So this is it: mid-semester exams. A time for reflection on the whirlwind introduction to whatever topsy-turvy law subject you're doing this semester. Also known as the week before you let loose too soon and down a strong vodka orange (or ten). But as those vodka oranges are still some time away, it's probably best for you to know now that there are five stages of sitting a law exam.
You can do no more. You’ve done the readings ten times, re-done the tutorial questions and spammed your lecturer and tutor so many times via email that it’s bordering on harassment. Now you’re outside the exam room, permitted materials held tightly in your clammy palm, and that eerie calm comes over you. Que sera sera, isn’t it? There is a strong feeling of unity as you and the rest of your cohort band together and march into the room, like William Wallace leading the Scots into battle. You’re either feeling very prepared or very defeated but either way, the exam is about to begin.

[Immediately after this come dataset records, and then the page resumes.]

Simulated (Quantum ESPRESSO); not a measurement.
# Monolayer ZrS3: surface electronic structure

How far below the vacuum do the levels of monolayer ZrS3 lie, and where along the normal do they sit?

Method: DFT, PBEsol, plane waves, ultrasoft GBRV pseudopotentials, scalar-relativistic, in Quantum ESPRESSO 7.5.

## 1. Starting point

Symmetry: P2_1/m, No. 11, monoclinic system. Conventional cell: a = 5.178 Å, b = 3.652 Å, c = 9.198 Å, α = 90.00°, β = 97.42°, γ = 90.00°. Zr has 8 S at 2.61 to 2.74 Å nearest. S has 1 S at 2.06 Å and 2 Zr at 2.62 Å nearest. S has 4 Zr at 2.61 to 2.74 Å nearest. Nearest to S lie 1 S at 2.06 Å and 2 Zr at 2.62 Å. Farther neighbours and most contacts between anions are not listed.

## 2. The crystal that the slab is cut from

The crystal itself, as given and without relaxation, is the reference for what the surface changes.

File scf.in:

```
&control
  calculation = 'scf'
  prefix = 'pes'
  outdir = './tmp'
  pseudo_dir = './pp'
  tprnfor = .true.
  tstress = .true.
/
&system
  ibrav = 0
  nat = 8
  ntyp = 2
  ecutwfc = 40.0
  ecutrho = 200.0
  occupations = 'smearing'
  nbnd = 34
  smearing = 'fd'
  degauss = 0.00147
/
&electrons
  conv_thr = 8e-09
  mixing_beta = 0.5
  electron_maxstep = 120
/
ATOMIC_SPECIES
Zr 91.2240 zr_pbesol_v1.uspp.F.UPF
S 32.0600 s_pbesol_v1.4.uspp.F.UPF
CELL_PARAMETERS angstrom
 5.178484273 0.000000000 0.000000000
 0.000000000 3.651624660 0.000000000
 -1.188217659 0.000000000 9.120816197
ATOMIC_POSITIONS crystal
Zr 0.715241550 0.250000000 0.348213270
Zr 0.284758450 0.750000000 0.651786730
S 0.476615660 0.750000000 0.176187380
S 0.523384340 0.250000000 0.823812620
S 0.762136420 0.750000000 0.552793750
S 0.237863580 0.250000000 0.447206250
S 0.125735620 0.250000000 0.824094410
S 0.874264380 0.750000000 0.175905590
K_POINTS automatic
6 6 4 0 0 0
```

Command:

Writing time begins and this stage of the exam can go one of two ways:
a. You can know exactly what the question is asking, what precedents to apply and the name of that ambiguous case that was only mentioned in the footnote of the textbook. You’ve got this.
b. Alternatively, you can know nothing, and might even look up to make sure you’re actually in the right exam room. You look around at your peers, at the clock, at anything except the paper in the hope that the answer may miraculously come to you. When nothing happens, you resort to staring at the page blankly, writing down random pieces of law you think might be relevant. This is going to be a long two hours.
Regardless of how stage 2 goes, eventually you get into a rhythm. Head down, writing at a steady pace (until stage 4), pausing only to think over your notes in your head. Of all the stages of the exam, this is the one where you feel most confident – answer the parts you know, gloss over the parts you don’t.
“There are 30 minutes remaining in this exam. You are not permitted to leave the exam room”.
Where did that time go? Half an hour to go, and you haven’t even reached the last question. You haphazardly conclude the question you’re working on and move on to the last one – most likely, the one you know least about. Those 30 minutes fly and before you know it, you’re wrist has fully cramped up but you don’t notice – you’re too busy scribbling down everything you can remember about the topic in the hope that some of it, ANY of it, applies to the question.
And then it’s over. That’s it! You’re done. This is often marked with a heavy sigh, and a tender clutching and rotating of your wrist which has by now lost all feeling. The supervisors collect your paper (sometimes with an encouraging smile, other times with a disconcerting grunt) and you wait at your desk until you here those blissful last words – “you may leave”.